Summer camp went international and their closing program was filled with international decorations and performances.
The five-week camp culminated in the closing program on Thursday, July 8, 2010 at 10 a.m. Campers ranged from the ages of 7 years old through 14 years old and were divided into four groups--7 and 8-year-olds, 9 and 10-year-olds, 11 and 12-year-olds and 13 and 14-year-olds.
The stage was decorated in both drawn and colored international decorations as well as artifacts from across the globe on loan from Mary Dugar’s family. They included things from Poland, Egypt, and an American Flag that flew over a U.S. base in Iraq.
The stage was only a back drop for the campers performances, however.
Campers performed four different dance numbers, each from a different area of the world. Before each performance, emcee Brian Cormier, who is also the site supervisor for the M. L. King Center, gave a brief history of the dance’s origins.
The 7 and 8-year-olds performed the limbo. The limbo originated on the island of Trinidad, not Hawaii like most believe. It is a celebration dance. The campers wore a beaded necklace they made during their performance.
The limbo was followed by tinikling, performed by the 9 and 10-year-old campers. Tinikling is the national dance of the Philippines. It involves two people beating, tapping, and sliding bamboo poles on the ground and against each other in coordination with one or more dancers who step over and in between the poles in a dance. As they danced, some of the girls in the group wore a skirt made of streamers.

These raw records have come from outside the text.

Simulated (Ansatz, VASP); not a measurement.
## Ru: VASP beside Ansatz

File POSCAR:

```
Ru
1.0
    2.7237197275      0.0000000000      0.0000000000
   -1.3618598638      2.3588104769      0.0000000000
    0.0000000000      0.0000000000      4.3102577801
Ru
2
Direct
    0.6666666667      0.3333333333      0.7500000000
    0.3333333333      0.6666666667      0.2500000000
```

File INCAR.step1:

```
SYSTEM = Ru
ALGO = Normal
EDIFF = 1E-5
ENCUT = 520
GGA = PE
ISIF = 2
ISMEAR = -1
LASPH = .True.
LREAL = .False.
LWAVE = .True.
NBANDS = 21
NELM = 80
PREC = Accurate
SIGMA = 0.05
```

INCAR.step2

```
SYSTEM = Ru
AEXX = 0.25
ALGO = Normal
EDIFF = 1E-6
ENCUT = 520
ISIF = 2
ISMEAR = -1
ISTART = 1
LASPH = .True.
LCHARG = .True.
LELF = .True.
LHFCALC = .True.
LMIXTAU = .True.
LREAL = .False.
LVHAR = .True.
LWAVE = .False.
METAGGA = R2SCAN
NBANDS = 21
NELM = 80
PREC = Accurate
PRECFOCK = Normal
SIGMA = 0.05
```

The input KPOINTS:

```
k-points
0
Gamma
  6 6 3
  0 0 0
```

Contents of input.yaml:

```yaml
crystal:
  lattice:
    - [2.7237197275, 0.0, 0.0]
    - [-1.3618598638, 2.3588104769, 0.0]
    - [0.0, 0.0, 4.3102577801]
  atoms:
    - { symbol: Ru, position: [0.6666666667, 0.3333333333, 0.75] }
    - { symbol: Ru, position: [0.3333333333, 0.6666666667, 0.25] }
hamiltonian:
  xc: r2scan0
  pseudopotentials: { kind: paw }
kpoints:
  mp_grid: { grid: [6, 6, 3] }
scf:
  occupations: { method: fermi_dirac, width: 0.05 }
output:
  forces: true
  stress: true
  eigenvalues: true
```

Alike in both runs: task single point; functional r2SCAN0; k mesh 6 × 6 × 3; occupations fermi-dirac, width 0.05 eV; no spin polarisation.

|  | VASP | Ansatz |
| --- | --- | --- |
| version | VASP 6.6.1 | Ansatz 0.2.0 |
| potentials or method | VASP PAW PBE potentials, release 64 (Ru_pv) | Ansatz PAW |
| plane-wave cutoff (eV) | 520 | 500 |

Campers in the 11 and 12-year-old group followed them with a version of a traditional Chinese fan dance, using homemade butterflies, dragons and fish, three things typically found in a traditional Chinese fan dance.
The next performance came from the 13 and 14-year-olds with some 11 and 12-year-olds that accompanied them. The group performed an African step number. Raven Woods served as choreographer and also performed during the number as well. The camp later recognized her for her work during the camp.
The final performances came from the camp’s “American Idol” winners.
“We thought it would be good to end at home,” joked Cormier.
Two of the winning groups--Luxurious Barbie and Dancers for Christ--performed dance numb ers.
After all the performances, a special thanks went to both the Martin Luther King Center and the Rice Festival Building, as well as their site supervisors, Cormier and Rachel Meyer, and their staffs.
Two campers in each age group were awarded for “Best Citizenship,” “Best Sportsmanship” and “Most Improved.”
Margaret Young, summer camp director, spoke near the end of the program, saying how happy she was at how well the camp had gone again this year. She said that 184 children enrolled in the camp this year.
Many people thanked Young throughout the program saying that without her, this camp would definitely not be possible
Mayor Greg Jones was also in attendance and said that he was impressed with what he saw.
“It looks like it’s been quite a summer,” he said.
Jones also acknowledged all the sponsors that helped make the camp possible as well as several council members who were in attendance.
The finale was held at the Martin Luther King Center, located at 1725 West Hutchinson Ave. in Crowley.